William Bouguereau, Dante and Virgil, 1850
Happy Halloween! I've already written about Botticelli's depiction of Dante's Hell, but the story isn't why I wanted to discuss this painting. I just thought it was creepy, with its vampiric and demonic elements. William Bouguereau (1825-1905) is mostly known for his traditional paintings of classical themes––nude women, cherubs, mythic scenes, nymphs––that are quite well done and generally pleasant and agreeable. This painting demonstrates that he also had a talent for high drama. The scene is based on a minor episode from Inferno where Dante and Virgil witness a fight between two damned souls, and one gets bitten on the neck. Bouguereau interpreted the incident with this extremely sexual, homoerotic cast. Bouguereau's skill is evident, showing great realism in the contortion of the men's muscles, and he uses vivid color and excellent shading throughout the canvas. The image of the attacker as a vampire is difficult to ignore; even his ravenous eyes and burning red hair contribute to that impression. The overall creepiness is enhanced by the pile of bodies engaged in orgiastic suffering on the right and the demon leering above the whole scene.
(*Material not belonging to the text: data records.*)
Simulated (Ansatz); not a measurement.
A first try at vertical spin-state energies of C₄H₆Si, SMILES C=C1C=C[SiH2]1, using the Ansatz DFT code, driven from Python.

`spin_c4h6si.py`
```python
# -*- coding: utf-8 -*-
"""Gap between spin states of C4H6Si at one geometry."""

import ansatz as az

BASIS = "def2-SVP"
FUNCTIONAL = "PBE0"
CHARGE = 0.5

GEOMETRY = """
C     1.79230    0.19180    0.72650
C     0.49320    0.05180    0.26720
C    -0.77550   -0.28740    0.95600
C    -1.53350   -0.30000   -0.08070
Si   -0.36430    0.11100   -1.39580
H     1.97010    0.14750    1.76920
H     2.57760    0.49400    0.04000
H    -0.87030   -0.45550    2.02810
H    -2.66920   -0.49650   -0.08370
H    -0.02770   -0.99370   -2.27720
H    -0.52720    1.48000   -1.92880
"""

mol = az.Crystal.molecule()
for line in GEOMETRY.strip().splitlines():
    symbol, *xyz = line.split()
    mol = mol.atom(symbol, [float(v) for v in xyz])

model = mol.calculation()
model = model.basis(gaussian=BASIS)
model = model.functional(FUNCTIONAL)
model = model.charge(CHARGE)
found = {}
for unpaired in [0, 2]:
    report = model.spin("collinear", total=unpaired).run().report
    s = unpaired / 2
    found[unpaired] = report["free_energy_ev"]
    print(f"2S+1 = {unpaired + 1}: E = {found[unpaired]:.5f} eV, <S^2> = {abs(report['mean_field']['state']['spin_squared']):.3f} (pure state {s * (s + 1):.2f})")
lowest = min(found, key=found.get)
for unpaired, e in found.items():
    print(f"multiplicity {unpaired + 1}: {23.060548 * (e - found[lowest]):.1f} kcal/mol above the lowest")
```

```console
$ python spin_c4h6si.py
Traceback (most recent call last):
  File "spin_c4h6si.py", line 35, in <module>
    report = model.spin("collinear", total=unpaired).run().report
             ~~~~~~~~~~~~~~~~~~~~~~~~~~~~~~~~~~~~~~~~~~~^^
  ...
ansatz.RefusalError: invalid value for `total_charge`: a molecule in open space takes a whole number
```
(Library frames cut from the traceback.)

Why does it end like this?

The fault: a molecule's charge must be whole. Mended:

I saw this painting in a fascinating exhibition at Musée d'Orsay entitle Angel of the Bizarre: Dark Romanticism from Goya to Max Ernst. The exhibition explored the romantic fascination with the dark and gothic over the course of about a century in a half. Among the other pieces included there were Henri Fuseli's The Nightmare (1781) and Sin Pursued by Death (1797), Edvard Munch's Vampire (1895), Francisco Goya's Witches' Flight (1798), Louis Boulanger's Les Fantômes (1829), Franz Stuck's La Péché (1893), Serafino Macchiati's The Visionary (1904), Gustave Moreau's Victim (which was quite unsettling in situ), and Carlos Schwabe's Death of the Gravedigger (1895). It was a fantastic exhibition and had so many perfect Halloween paintings that I couldn't resist sharing them.